Swimming in the Dark
By Tomasz Jedrowski
Bloomsbury
At the end of 1981, martial law was declared in the Socialist Republic of Poland, but Ludwik Glowacki wasn’t there as he had got on a plane and flown to the safety of America after graduating from university. It had been a difficult decision to leave his homeland and even more difficult to leave the love of his life Janusz.
Tomasz Jedrowski, who was born in West Germany to Polish parents and studied law at Cambridge, has centred his first novel around the forbidden love between two young men in Communist Poland. Their passions erupt with youthful enthusiasm when they meet on an agricultural work camp.
However, when the blissful summer of swimming in secluded lakes comes to an end, they must face the harsh realities of their lives in Warsaw. Ludwik has ideas of doing a doctorate while Janusz gets a job in the office of ‘press control’.
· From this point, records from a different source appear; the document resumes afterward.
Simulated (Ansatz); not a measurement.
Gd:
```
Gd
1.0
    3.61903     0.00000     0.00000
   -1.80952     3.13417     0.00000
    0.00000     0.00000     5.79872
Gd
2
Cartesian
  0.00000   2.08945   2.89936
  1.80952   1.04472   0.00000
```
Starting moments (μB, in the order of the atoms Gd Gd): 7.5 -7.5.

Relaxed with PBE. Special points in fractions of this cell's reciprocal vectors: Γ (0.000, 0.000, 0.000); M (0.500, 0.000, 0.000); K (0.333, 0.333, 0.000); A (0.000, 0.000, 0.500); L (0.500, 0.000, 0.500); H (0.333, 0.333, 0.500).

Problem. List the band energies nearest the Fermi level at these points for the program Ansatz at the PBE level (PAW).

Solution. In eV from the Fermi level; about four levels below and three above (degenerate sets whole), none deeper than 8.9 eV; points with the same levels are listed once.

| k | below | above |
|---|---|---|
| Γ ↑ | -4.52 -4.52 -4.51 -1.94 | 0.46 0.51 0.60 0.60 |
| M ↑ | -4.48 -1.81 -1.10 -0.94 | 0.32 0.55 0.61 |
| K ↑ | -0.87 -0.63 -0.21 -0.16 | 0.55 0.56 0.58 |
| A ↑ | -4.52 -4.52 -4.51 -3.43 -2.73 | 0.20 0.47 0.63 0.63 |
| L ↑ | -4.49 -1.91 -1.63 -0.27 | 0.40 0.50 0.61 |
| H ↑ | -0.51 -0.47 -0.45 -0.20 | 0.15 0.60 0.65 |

To make matters worse, Ludwik is disillusioned and wants a better life while Janusz is unquestionably patriotic and is willing to work within the system.
Hania, the daughter of a high-ranking government official, flirts with Janusz but she also has access to Western luxuries, drugs and a great summer house to have parties in. Janusz does little to stop Hania’s advances and Ludwik begins to feel the distance created by Janusz’s beliefs as well as his need to fit in.
Thanks to his mother and grandmother, Ludwik knows that there are better alternatives. Ludwik begins to feel that his life was “a tiny narrow corridor with no doors leading off it, a tunnel so narrow it bruised [his] elbows, with only one way to go.”
It is a compelling love story that is written with such lyricism that you have to read until the end, even though you know what will happen as it is foreshadowed at the beginning of the novel. Ludwik has such reluctance facing ‘his darkness’, just like his country did soon after when it had to face “its archive of lies, wading through the bog towards some new workable life”.